Cant this be done with just a linter to enforce some rules without forcing an auto format. I really liked just working with a linter to enforce style, as long it passed everything was fine. But still left some room for the coder to make things readable


“Readable” is equivalent to “I am used to reading code like that” rather than “there is some idealised metric that defines readability”

You are mistaking your own habits for your rationality


I don't think that's true otherwise I would never be able to improve my codes readability. I have received suggestions that make code better to read and have read others code that I found to be neater. If it was just my habits then everything written by other people would always be harder to read


<salesman voice>Black's strictness getting you down? Try autopep8: The flexible Python formatter!</>

Its fast enough, can be made to run incrementally, has enough configuration options, and accepts a project-specific configuration file. There is room for a solution in-between laissez-faire and black's strictness.


I agree on the need for configurability, but the counterpoint is that on a team of devs where everyone has their own IDE auto formatting activated, applying this to the whole file just for a tiny logical change would create a lot of VCS noise. Autoformatters ensure that what makes it into the master branch has no surprises.

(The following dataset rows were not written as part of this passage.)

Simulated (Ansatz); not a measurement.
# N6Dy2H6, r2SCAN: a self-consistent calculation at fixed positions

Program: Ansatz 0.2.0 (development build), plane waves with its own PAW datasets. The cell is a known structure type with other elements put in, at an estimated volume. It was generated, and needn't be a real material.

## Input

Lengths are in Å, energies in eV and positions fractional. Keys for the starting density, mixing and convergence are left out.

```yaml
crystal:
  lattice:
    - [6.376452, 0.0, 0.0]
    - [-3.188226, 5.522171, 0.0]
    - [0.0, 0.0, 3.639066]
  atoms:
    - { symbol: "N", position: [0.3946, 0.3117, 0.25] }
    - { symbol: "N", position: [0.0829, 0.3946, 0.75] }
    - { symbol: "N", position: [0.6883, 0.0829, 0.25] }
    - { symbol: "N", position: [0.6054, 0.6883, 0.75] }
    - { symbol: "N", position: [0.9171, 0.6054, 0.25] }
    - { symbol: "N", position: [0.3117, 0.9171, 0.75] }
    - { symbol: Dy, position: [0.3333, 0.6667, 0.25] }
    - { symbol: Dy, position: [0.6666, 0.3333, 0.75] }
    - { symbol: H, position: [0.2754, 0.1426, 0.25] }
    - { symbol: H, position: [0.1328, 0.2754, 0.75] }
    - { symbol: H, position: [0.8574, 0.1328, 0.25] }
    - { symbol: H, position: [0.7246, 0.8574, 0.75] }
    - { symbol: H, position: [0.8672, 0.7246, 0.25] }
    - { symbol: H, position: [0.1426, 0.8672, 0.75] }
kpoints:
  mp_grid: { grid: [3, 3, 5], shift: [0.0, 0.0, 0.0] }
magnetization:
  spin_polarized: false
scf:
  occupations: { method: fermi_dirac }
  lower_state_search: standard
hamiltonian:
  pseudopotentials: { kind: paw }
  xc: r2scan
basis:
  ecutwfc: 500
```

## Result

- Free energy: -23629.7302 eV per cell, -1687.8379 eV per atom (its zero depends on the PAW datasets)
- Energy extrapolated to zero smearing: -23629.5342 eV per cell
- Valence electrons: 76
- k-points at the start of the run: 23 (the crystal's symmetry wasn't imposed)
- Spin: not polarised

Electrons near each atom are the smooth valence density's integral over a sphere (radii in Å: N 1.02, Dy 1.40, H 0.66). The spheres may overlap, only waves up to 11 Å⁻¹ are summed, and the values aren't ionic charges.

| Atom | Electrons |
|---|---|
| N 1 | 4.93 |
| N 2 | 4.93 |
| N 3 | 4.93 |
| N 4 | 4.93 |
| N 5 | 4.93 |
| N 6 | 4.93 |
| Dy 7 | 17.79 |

Just have no automatic formatting and have a good consensus agreed upon. I like to write ";" in JS for example, like in old times. I find it more explicit. However, I made a compromise for one project, where people had started out without ";" at the ends of lines. Sometimes you have to make compromises.

If no one is automatically code formatting, then no such noise is created. You could even get a linter telling you about PEP8 violations by underlining stuff for example and configure an exception list for the linter, which is company wide, but not have any automatic change happening. The worst offender is automatic code formatting at commit time. You think you commit one thing, but the formatter commits another.


> Just have no automatic formatting and have a good consensus agreed upon.

Wow, I wish I lived in your world. I've never see a team larger than 3 people have a consensus on code formatting.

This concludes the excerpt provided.